Antonio Guerrero, one of the five Cuban antiterrorists unjustly imprisoned in the United States since 1998 has had his sentence reduced to 21 years plus 10 months in jail.

Judge Joan Lenard ignored an agreement reached by the US government and defense attorneys to settle on a reduction to 20 years when she approved the lighter sentence 13 October in Miami.

Fernando Gonzalez and Ramón Labañino, who were due to be resentenced with Antonio had their hearings postponed after the judge issued an order in response to a request by the defense.

All three had their previous sentences overturned by the 11th Circuit of Atlanta’s Court of Appeals which declared their orignal punishment too harsh because the government had never proved that they had traded in “top secret” intelligence.
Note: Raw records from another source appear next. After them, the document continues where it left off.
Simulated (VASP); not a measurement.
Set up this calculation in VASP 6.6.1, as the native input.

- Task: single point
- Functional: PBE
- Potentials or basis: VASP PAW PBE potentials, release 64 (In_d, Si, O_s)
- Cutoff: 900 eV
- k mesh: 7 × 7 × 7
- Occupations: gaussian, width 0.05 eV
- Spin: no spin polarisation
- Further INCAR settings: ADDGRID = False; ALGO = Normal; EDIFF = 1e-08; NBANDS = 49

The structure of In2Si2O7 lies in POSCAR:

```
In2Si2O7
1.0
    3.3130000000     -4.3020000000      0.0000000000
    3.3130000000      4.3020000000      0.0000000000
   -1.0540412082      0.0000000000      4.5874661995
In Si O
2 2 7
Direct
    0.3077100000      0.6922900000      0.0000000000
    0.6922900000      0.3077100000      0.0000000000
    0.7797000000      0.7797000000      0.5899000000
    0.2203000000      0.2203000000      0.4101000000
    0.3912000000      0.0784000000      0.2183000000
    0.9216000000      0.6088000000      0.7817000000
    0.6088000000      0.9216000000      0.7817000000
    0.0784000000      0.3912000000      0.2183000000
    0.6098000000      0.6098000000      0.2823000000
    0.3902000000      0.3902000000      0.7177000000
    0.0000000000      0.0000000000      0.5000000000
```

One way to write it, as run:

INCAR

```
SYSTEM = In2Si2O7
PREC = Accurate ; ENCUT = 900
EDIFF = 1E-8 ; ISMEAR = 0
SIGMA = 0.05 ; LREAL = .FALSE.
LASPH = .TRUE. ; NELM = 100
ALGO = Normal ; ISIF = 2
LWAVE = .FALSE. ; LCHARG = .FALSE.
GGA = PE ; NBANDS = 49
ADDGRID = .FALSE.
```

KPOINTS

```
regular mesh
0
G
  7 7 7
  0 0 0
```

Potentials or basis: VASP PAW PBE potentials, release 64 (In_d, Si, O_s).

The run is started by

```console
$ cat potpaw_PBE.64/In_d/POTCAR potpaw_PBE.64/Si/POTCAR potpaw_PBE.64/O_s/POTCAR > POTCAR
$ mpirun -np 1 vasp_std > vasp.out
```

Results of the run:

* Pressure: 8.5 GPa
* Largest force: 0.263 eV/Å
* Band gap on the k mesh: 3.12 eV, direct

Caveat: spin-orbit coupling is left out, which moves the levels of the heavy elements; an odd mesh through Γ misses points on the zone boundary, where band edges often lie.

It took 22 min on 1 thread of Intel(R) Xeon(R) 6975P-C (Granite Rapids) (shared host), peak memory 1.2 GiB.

Judge Joan A. Lenard of Federal District Court replaced Antonio Guerrero’s life sentence with a sentence of 262 months, which means he will be out of prison in about seven years, counting time served since his 1998 arrest and time off for good behavior. Prosecutors and Mr. Guerrero’s lawyers had asked for the sentence to be reduced to 240 months.

“It was odd,” said Leonard Weinglass,
Mr. Guerrero’s lawyer. “You have a man who was on a military base but who didn’t take a single classified document and no one testified that he injured U.S. national security, but the judge still rejects the prosecutors’ request to lighten the sentence.”